Galaxy S10 First-Day Registrations in South Korean Are off to a Disappointing Start When Compared to Galaxy S9’s Figures
With its tenth anniversary Galaxy flagship phones, Samsung was apparently hoping to turn the tide around and attract more sales than the Galaxy S9 and Galaxy Note 9. The Galaxy S10 comes with a rear triple camera setup, an in-display fingerprint scanner, and massive internal storage for the average user. It also comes with a massive design change when compared to its predecessor. However, if the latest reports originating from Korea are anything to go by, these feature-packed phones failed to perform as expected in Samsung’s home ground, most likely causing concern for the technology behemoth.
The Galaxy S10 Pre-Orders Might Have Been Low Because Customers Are Waiting for the 5G-Enabled Variant
The three major mobile carriers of South Korea, KT, SK Telecom, and LG Uplus started receiving pre-orders for the new phones from February 25 and shipments started going out on March 4. Per unverified reports, pre-orders for the Samsung Galaxy S10e, Galaxy S10, and Galaxy S10 Plus came in at 140,000 on the first day. Comparatively, 180,000 units of the Galaxy S9 were booked on its first day last year and the Galaxy Note 9 attracted 200,000 subscribers when the pre-orders were opened in August 2018.
The Galaxy S9 had already not sold well and for its successor to perform even worse would be a legitimate cause of concern for the South Korean giant. There could be various reasons behind the alleged poor initial performance of the Galaxy S10 lineup. First off, it carries an inflated price tag. Other than that, Samsung is going to release a 5G variant of the Galaxy S10 later this month and people might have sat out the 4G LTE Galaxy S10 phones in anticipation of that model.

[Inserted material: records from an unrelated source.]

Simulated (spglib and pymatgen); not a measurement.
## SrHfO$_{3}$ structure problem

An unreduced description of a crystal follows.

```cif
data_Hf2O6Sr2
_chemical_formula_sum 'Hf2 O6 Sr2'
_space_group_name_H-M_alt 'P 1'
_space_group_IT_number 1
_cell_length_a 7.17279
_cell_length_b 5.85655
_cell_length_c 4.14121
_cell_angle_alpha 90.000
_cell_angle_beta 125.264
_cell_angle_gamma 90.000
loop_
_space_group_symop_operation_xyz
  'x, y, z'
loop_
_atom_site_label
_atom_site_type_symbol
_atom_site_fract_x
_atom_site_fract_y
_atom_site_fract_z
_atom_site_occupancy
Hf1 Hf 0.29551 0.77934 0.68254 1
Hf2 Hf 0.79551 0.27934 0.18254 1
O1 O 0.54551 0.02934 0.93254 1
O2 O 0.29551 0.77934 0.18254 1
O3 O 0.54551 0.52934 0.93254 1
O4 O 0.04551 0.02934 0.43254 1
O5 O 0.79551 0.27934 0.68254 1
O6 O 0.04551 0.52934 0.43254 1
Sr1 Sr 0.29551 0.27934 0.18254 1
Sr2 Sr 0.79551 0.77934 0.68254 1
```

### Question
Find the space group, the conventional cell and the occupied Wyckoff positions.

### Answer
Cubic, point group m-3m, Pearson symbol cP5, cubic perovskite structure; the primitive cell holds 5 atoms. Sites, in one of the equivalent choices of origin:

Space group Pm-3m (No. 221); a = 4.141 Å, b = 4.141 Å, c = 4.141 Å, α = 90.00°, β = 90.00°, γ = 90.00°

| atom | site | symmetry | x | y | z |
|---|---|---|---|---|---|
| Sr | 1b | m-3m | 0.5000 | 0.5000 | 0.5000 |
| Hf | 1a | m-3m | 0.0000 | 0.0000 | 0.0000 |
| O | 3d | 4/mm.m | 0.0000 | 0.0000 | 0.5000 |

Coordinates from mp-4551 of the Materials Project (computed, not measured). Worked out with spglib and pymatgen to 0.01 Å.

Later on, in May, the company is going to launch the Galaxy Fold, and it could be that customers want to have all the choices on the table before taking a pick. Lastly, the overall smartphone marker is not doing well in general and customers are holding on to their older devices for longer, which could explain the low pre-orders.
Either way, the stats do not look good for Samsung. On the other hand, some reports claim that the phones are doing comparatively better in China and the U.S. However, with no official figures from Samsung itself, it’s too soon to comment on the market performance of the Galaxy S10. It’s also a prudent practice to not judge the sales performance of the flagship by simply seeing how many pre-order numbers were recorded.